New app, Oxford Guru, aims to change the way people see Oxford
Published 10:23 am Thursday, October 26, 2017
By John Touloupis
Special to the EAGLE
Gathered around a dark, wooden coffee table in their room in their fraternity house, three Ole Miss students work on an ambitious plan to alter the way people navigate Oxford.
Blaine Sullivan, a sophomore entrepreneurship major from Florida, walks out of the 14 by 14-foot room, stepping on dirty clothes and crushed cans of Natural Light to take a phone call from their app developer, Darren Nelson.
Sophomore marketing and corporate relations major Dylan Kaplan, nicknamed the California Cowboy, scans Excel spreadsheets with dozens of listings of restaurants, shops and businesses. He pounds his keyboard while plugging essential information like store hours and phone numbers, along with a brief description of the store into Google calendar.
Memphis native Will Courtney, a sophomore public policy leadership major, lounges on his camo couch, sifting through his contacts on his iPhone trying to decide who he should reach out to for branding help.
“We need people with a big following,” Courtney said. “We need people big on campus or who have huge followings on social media.”
Together, the trio is in the midst of one of their biweekly founder’s meetings.
Their app, Oxford Guru, launched on the app store Saturday, Oct. 21, in honor of the Rebel’s biggest home game of the year against LSU.
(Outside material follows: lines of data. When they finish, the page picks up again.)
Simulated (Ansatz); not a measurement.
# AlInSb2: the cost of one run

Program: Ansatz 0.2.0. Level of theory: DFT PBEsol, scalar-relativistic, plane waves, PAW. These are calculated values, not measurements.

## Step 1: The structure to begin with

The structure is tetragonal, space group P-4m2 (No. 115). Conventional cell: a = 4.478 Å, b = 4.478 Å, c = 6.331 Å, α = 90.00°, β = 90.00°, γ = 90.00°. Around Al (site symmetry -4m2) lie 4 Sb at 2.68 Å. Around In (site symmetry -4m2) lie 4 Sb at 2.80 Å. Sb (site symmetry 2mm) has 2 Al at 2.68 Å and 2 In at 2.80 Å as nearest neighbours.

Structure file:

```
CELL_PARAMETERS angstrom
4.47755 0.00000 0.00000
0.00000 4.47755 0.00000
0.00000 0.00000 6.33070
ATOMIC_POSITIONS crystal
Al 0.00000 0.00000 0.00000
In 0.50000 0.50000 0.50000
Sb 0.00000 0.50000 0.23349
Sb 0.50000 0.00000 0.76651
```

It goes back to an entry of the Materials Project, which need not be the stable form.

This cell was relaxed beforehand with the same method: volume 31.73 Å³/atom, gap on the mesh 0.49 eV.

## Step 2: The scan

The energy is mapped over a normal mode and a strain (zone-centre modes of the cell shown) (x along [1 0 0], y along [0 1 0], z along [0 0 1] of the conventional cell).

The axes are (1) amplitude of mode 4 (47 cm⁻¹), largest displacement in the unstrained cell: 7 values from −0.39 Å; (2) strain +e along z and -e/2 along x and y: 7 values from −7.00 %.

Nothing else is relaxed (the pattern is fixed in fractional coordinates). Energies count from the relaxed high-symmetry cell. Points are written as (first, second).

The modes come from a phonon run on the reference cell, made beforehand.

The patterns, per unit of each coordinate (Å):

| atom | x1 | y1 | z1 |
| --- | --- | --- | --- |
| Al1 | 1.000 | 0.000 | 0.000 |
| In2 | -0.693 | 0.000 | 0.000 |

“It’s a synthesis of Oxford. It literally has everything you need two clicks away,” Sullivan said. “Whether it’s live events, which bars are hosting what bands, food and drink specials, clothing sales, it doesn’t matter. Everything is on there.”
Back in 2011, Sullivan’s father, J.D. Sullivan, created the original Oxford Guru Facebook page with the hope an app would be on the way. However, Sullivan’s original software company Town Wizard struggled to create the app he wanted.
“J.D. made the Facebook page anticipating the app would come with it,” Courtney said. “But it wasn’t what they were looking for, it wasn’t what they wanted.”
The older Sullivan and his partner, Mike Ragsdale, owner of 30A.com and the 30A app, worked with the developer Destin Shines to create their own app.
“They wanted their app and technology to be exactly what they wanted,” Sullivan said.
When the younger Sullivan enrolled at Ole Miss last fall for his freshman year, the father and son duo were ready to bring their patent tested and approved technology back to Oxford.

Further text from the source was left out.